A review by yourbookishbff
The Finest Print by Erin Langston

emotional funny hopeful lighthearted reflective medium-paced
  • Plot- or character-driven? A mix
  • Strong character development? Yes
  • Loveable characters? Yes
  • Diverse cast of characters? No
  • Flaws of characters a main focus? No

5.0

The Finest Print is a next-generation love story for those who've read Erin Langston's earlier works, but it will easily stand alone for new readers. Our female main character, Belinda "Belle" Sinclair, is daughter to Gavin and Emilia (Some Winter's Evening) and niece to Nate and Cora (Forever Your Rogue), and at the story's start, we see the trigger of her societal fall: a broken engagement to a power-hungry bore. The fall-out for her is immediate and sustained, and she becomes isolated from friends and society-at-large, forced to carve out unconventional spaces for herself. Now, several years later, she spends the majority of her days tagging along with her father - now a judge - as he presides over cases at the Old Bailey while writing (and relentlessly revising) drafts of her crime novel. Her life has settled into a well-worn, melancholic groove. 

Enter our male main character, Ethan Fletcher, the (bearded and broad) American heir to a struggling print shop. In his return to London, Ethan discovers he's inherited a shocking amount of debt and a rapidly approaching deadline for paying it off. The two meet by chance and learn just enough to discover they could perhaps be useful to one another - where he desperately needs a fast-selling publication to pay down his debt and keep the print shop open, she is desperate to see her stories in print after years of rejection. While his idea to publish a penny blood is, at first, an insult to our budding gothic novelist, the two quickly chart a path forward as partners, and begin publishing serialized crime stories featuring a housemaid-turned-amateur-detective. Their penny blood project brings to life a fascinating few years in the early Victorian era, when the "knowledge tax" (or news tax) made news less accessible to lower/working classes and genre fiction became a more economically viable and widely accessible route to readers. The inner workings of the press, the trials of female writers of the era, and the prevailing attitudes about gothic literature work together to create a compelling and original backdrop to this class difference love story.
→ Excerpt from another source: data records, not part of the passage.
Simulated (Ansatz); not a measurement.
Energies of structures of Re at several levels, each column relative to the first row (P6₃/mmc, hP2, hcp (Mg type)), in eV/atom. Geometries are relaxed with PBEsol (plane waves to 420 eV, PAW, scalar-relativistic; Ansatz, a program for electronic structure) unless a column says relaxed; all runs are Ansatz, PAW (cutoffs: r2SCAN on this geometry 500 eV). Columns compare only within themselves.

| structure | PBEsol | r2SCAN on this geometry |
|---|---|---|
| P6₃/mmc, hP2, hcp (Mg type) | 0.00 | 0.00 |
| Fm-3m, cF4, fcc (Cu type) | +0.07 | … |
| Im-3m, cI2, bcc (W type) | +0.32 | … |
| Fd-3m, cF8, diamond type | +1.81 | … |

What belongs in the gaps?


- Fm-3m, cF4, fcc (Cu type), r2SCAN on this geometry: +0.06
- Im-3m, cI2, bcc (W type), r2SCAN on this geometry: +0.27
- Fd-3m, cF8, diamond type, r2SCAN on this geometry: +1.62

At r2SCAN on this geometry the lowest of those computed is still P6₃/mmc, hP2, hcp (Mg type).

For those who know and love Langston's work, it will be no surprise that her prose in The Finest Print is earnest and lush as she shows two people who are equally hurting and healing learn to trust and depend on one another. I've always appreciated how Langston balances power between her main characters, and the dynamic between these two is particularly nuanced - where Belle is socially outcast, she is still monied and secure, and Ethan, while operating from a blank slate, has no familial wealth or foothold in London, and is struggling to establish himself and his business. Their romance is tender, sincere and direct, and they insist on honesty with one another in their work and in their intimacy (and their discussions of birth control and consent are excellent and sexy as heck). This story cemented Langston as one of my favorite historical romance authors writing today. 

Thank you to the author for an advanced reader's copy.